Last month on November 19th I picked up a pair of Seagate 1.5TB hard drives for the server. At $139.99 a piece they have the cheapest price per gig for hard disk space as of that date. At that price it comes out at approximately 10 cents per actual gigabyte! As of writing this though they are going for $129.99 a piece making it 9.3 cents per actual gigabyte. While technically it’s cheaper to use DVD’s still as they run about 5-7 cents per gig, who really wants to carry around 318 DVD’s to match the size of a 1.5TB drive. Plus try keeping that many discs scratch free. I think the convenience of a hard drive is way worth the extra cost.
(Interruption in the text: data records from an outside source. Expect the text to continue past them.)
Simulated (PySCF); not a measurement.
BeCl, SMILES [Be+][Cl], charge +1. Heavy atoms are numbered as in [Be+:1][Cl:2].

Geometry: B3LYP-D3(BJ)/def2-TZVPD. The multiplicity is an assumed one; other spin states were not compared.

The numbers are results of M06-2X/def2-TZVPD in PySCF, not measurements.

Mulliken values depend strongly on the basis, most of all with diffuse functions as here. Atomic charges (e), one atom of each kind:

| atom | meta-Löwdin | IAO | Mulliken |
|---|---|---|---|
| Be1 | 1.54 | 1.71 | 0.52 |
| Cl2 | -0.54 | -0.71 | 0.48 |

Anyway, back to the server. I put the new drives into the server and originally I was planning to run them in RAID1 but decided against it as I heard a lot of stuff on the net about the drives freezing momentarily and cause RAID arrays to go corrupt. I heard Seagate had a firmware update on the way to fix that (which is now currently available), but I decided I didn’t want to risk it and put the drives in as solo drives. I did however maintain my goal of data redundancy by creating what I like to call a fake RAID1 array by using the free tool from Microsoft called Sync Toy. With this little app you select a couple of directories to make a pair and then you set how you would like them to be synced. I selected the two drives right at the root and set the sync mode to echo because all the file movements would be done on the first drive and I just wanted the second drive to match it, thus creating my backup. I then set the windows task scheduler to run the sync every night. Sure it’s not as ideal as a RAID1 where the mirror copy is made at the same time as the original, but it works. I also kind of like this method better too because should one drive go down the other has the backup copy, but because it is in a single drive mode there is no rebuilding the RAID array or anything like that. I just replace the down drive and use Sync Toy to synchronize them again. Also, it lets me pull the drive out and put it into any other computer and it works! It can read the drive without loading up any RAID drivers. Always convenient.
I must say though that these drives are FAST!!! When I put the drives in and copied the data off the 640 GB to the first 1.5TB I was able to get sustained transfer rates of 90 MB/sec, but that’s not even the fastest! When I transferred the data from the first 1.5 TB to the second I was greeted with sustained transfer rates at high as 110 MB/sec! Basically put, these are the first drives I’ve seen that would actually be capable of saturating a gigabit network link. Nice!!
As a side note, I have not experienced the drive freeze issue thus far however, now that the firmware update is out I will be updating the drives. I don’t know how the drives would respond to being upgraded if they where setup in RAID, but fortunately I don’t have to find out.